About this item

The Allied airborne and amphibious landings in Normandy on D-Day on June 6, 1944, opened up the long-awaited Second Front against Nazi Germany, but after overcoming the German coastal defenses at Utah and "Bloody Omaha," the US Army found itself having to contest every hedgerow and street in a nightmarish battle of attrition. Even once Normandy had been secured for the Western Allies, the grueling battles on the Siegfried Line, the Ardennes, and elsewhere would test both sides to the limit before the Germans' unconditional surrender of May 1945.Featuring full-color artwork, specially drawn maps, and archive photographs, this study offers key insights into the tactics, leadership, combat performance, and subsequent reputations of six representative US and German infantry battalions pitched into three pivotal actions that determined the course of the campaign for mastery in Western Europe at the height of World War II.



About the Author

Steven Zaloga

Steven Zaloga is a senior analyst for Teal Group Corp., an aerospace consulting firm. His professional specialization is the commercial and technological aspects of the international trade in missiles, precision guided munitions, and unmanned aerial vehicles. He also serves as an adjunct staff member with the Institute for Defense Analyses, a federal think-tank.

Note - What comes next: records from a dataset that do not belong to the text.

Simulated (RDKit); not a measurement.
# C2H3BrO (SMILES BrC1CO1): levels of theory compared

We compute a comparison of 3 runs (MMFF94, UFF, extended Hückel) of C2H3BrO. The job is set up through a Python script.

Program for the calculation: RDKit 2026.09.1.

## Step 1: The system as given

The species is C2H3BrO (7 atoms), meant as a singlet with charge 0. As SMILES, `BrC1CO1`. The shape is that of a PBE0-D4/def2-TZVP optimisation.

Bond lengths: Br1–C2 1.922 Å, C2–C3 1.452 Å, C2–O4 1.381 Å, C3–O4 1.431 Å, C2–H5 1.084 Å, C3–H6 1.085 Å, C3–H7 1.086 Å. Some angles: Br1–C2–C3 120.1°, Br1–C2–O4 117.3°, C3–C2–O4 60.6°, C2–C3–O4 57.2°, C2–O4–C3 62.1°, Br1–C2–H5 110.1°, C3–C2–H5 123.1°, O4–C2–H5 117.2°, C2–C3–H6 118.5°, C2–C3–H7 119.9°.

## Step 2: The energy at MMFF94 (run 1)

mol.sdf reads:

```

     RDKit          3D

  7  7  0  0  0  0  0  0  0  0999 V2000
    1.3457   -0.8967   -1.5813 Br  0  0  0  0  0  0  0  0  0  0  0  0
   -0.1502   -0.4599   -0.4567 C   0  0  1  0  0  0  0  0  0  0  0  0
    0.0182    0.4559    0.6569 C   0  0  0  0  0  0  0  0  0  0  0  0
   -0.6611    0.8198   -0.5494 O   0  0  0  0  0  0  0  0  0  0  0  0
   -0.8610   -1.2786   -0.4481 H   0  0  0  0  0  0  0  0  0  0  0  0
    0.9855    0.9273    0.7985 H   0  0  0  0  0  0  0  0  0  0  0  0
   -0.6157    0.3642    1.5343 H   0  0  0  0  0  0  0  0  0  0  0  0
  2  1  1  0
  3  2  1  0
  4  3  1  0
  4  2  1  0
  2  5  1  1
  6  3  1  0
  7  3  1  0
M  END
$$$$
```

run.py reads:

Mr. Zaloga has published numerous books and articles on military technology and military history. His books have been translated into Japanese, German, Polish, Czech, Romanian, and Russian. He has been a special correspondent for "Jane's Intelligence Review" and is on the executive board of the "Journal of Slavic Military Studies". From 1987 through 1992, he was the writer/director for Video Ordnance Inc., preparing their TV series "Firepower" that aired on The Discovery Channel in the US.

Mr. Zaloga was born in 1952 and received his BA in history from Union College, Schenectady, NY. He received an MA in history from Columbia University specializing in modern East European history, and did graduate research and language study at Uniwersitet Jagiellonski in Krakow, Poland.